Section 2B of the Wills Act states that if a person dies within three months after they were divorced (or their marriage was annulled), any will they executed before such divorce or annulment must be given effect to as if their former spouse had died before such dissolution, unless it appears from the will itself that the deceased testator intended to benefit the surviving previous spouse.
In essence, the rationale behind including section 2B into was to provide for a three-month “grace period” during which divorcees can draft new wills that take proper account of their altered circumstances, says Lize de la Harpe, senior legal adviser at Sanlam Corporate.
Although this provision has been in effect for more than 30 years, many people remain unaware of its implications. De la Harpe unpacks a Supreme Court of Appeal (SCA) case that put this little-known legal provision under the spotlight – and explains what it means for anyone who has been through a divorce.
High Court case
In the matter of J W v Williams-Ashman NO and Others (2020), the High Court in Cape Town was asked to declare section 2B of the Wills Act inconsistent with the Constitution.
The applicant was the former spouse of the late NW. The parties were married out of community of property with accrual on 11 June 2011. Some four days before their marriage, NW executed a will in which she bequeathed her entire estate to her “husband” (the applicant) and appointed the first respondent, her attorney, as executor.
They divorced on 24 October 2016, incorporating a consent paper setting out the division of their assets. On 18 October 2016 – about a week before the decree of divorce was issued – NW sent the applicant an email in which she asked him whether he had changed his will, or whether their agreement that they would leave their assets to one another in the event of their death still stood. The applicant never responded to the email. On 8 December 2016, NW committed suicide.
The applicant could no longer inherit from her estate, because NW died within the three-month period as envisaged by section 2B. As a result, NW’s parents stood to inherit the residue of her estate under the rules of intestate succession because she left no descendants.
The applicant approached the Cape High Court for an order declaring that section 2B is inconsistent with the Constitution because it conflicts with section 25(1) and offends the provisions of section 34. He based his arguments on his allegation that the provisions of section 2B are unknown to the general population, as well as on the email NW sent him regarding his will. The application was opposed.
The court looked at the history of section 2B (including similar laws in other foreign countries) and held that the result of section 2B is proportional to the situation it aims to address and is therefore not unconstitutional.
The court also held that section 2B is not procedurally unfair and does not constitute a limitation of the applicant’s right of access to a court as set out in section 34 of the Constitution. The application was accordingly dismissed.

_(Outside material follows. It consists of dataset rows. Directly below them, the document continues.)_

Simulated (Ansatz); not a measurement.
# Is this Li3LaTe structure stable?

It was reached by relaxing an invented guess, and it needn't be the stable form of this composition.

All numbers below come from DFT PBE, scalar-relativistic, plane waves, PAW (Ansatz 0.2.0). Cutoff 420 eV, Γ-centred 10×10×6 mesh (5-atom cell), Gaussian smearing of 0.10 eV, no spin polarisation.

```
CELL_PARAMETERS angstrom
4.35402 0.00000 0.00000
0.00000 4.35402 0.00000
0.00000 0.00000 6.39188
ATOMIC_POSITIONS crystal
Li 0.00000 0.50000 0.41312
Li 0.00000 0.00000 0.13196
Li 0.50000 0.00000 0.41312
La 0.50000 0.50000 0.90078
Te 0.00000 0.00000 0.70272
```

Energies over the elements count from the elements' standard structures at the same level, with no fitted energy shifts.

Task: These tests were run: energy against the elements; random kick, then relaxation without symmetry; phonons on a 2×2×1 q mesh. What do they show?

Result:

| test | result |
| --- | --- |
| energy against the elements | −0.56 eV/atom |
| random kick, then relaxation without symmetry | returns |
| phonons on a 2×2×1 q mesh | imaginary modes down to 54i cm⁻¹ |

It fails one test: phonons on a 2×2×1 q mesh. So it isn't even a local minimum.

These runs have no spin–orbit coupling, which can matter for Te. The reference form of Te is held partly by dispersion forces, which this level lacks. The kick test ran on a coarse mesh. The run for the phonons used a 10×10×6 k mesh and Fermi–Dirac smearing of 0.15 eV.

Aggrieved with the outcome, the applicant lodged an appeal against the judgment.
The SCA decision
The appellant did not contest the proposition that section 2B has a legitimate object. Rather, the appellant argued that it is too restrictive because it does not permit of the consideration of evidence outside of the will to determine whether the testatrix intended to benefit her previous spouse, notwithstanding the dissolution of the marriage. Whether this constraint amounts to arbitrary deprivation in terms of section 25 of the Constitution was thus the issue upon which the appeal turned.
The SCA held that a testatrix gives expression to her intention in her will, properly executed in conformity with the Wills Act. It is this intention that is relevant to the paramountcy carve-out. In addition, what must be determined is not some general wish to benefit the previous spouse, but an intention to do so, in her will, despite the divorce.
The court found there were no reasons to deviate from the settled legal principle that the will of a deceased is the ultimate expression of such a deceased’s intention with regard to succession. As such, the appellants arguments could not stand.
The appeal was dismissed with costs.
Key takeaways
Most people who get divorced do not realise that unless they revoke a prior will that favours their former spouse, it will have to be given effect to notwithstanding the terms of any generous settlement they may have arrived at during the divorce. In fact, they may even assume that divorce will automatically result in disinheritance of their former spouse – which is not the case, De la Harpe says.
The possibility of a testator/testatrix spouse dying immediately after their divorce (within the three-month period provided for in section 2B) is extremely low. Thus, in reality, the provision affects only a very small number of people (and that’s in all likelihood why this provision is relatively unknown).
Nevertheless, estate planners and drafters of wills must ensure that divorcing clients are made aware of the implications of section 2B and plan accordingly, De la Harpe says.
Also remember, the provision does not apply in respect of a testator who has executed another will after a divorce. Any will signed after a divorce is excluded from section 2B’s ambit and will therefore not be affected, even if it was made within three months after the date of divorce.
Disclaimer: The information in this article does not constitute legal, estate planning, or financial planning advice that is appropriate for every individual’s needs and circumstances.